Things I've Learnt from Watching My Favourite Doctor Who Stories: Part 4 - Pyramids of Mars

 4. Pyramids of Mars


You can't always trust a man in a fez and that isn't my Mummy...



Pyramids of Mars was the first Doctor Who story I saw on video rather than on TV and so has a special place in my heart. The sheer joy of seeing a classic Doctor Who story with the first Doctor I remembered was palpable. I grew up in Abingdon in Oxfordshire and there was a music shop in the High Street called Haken and Bell, which in the mid 1980s started a video library. Among the small selection was Pyramids of Mars and I begged my parents to hire it out for the weekend. 

I was thirteen and thought it was absolutely brilliant! I remember it was during the Trial of a Time Lord season and while I don't remember thinking that Pyramids was much better than Trial, I did watch the video a couple of times over that weekend to enjoy it as much as possible before having to take it back to the shop. 

It was amazing. Tom Baker was amazing, I was spellbound by the way he would go from silly "Is this where he keeps his relatives?" to serious "what are you afraid of?" with such ease and conviction. Watching Tom when I was younger during Season 17 he was quite jokey, but still the hero, safe and friendly. Here, apart from the initial humourous lines about Marie Antoinette, he's abrasive and snappy, he's angry at Laurence Scarman at the beginning of part three for ruining his plan and he's dismissive of Sarah when they discover Laurence, murdered by his brother. Not that different from the then current Doctor, the other Mr Baker... 

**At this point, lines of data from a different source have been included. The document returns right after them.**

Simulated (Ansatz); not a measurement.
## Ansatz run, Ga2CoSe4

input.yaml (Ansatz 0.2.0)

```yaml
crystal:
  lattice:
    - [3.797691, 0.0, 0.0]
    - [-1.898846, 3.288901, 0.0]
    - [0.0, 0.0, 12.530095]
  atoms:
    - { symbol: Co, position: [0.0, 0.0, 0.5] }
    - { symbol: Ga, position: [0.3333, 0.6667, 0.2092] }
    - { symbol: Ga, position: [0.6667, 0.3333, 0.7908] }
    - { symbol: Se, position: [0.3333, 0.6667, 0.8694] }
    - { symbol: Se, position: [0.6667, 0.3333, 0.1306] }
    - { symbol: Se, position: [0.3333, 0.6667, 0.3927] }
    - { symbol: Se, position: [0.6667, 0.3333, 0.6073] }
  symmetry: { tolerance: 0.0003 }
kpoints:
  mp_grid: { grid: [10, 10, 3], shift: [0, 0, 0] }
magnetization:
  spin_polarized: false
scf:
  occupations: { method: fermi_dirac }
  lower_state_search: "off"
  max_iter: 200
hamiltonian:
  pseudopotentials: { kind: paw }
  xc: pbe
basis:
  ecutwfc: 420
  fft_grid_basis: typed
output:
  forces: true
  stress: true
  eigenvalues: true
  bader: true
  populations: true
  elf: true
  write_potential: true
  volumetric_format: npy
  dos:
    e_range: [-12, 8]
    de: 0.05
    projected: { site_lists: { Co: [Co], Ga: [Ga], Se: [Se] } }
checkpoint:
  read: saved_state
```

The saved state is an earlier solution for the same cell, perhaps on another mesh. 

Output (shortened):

Received fan wisdom had told me this story was brilliant and much better than the current run. Now I enjoy both Pyramids of Mars and Trial of a Time Lord, but there's an urgency and sinister undertone to Pyramids which, let's be honest, is missing slightly from Trial. Pyramids also has a script editor working his socks off as a script editor and writer, with this story being pretty much a page one rewrite! Trial is not the finest hour of the then script editor let's say... 

This is one of those stories that's built on many memorable moments. The Mummies were creepy, the death of the poacher could have been comic but was grotesque. There's a horrible death scene where Dr Warlock is screaming for help. It's not gory but the fear is palpable. But the story belongs to Sutekh, evil personified. Played by Gabriel Woolf, his performance is terrifying simply by the power of his voice. The scenes at the beginning of the last episode are spellbinding, where Sutekh tortures the Doctor. It's very simply done with just a green light shining on Tom Baker, it's the performances that make it so memorable. Baker is the best Doctor to convey pain and here he totally convinces that he is in absolute agony. 

In contrast, there's the wonderful moment in part four - the moment Tom Baker rebelled! The scene where the Doctor and Sarah walk in on the mummy was based on the old Marx Brothers routine of walking in and straight out again. He suggested it to director Paddy Russell (Tom referred to her as "sir!") but she forbade it. Tom then said to Lis they were going to do it anyway! To be fair to Paddy Russell she kept it in and this is a wonderfully daft moment in quite a dark story. 



Some say the end is a bit convenient but it's not the only Doctor Who story to suffer that. Pyramids of Mars is exceptionally good television, nor just exceptionally good Doctor Who. It was part of a golden age of the programme where ratings were high (according to Jictar episodes three and four hit 14m and 15m, much higher than the BBC figures!)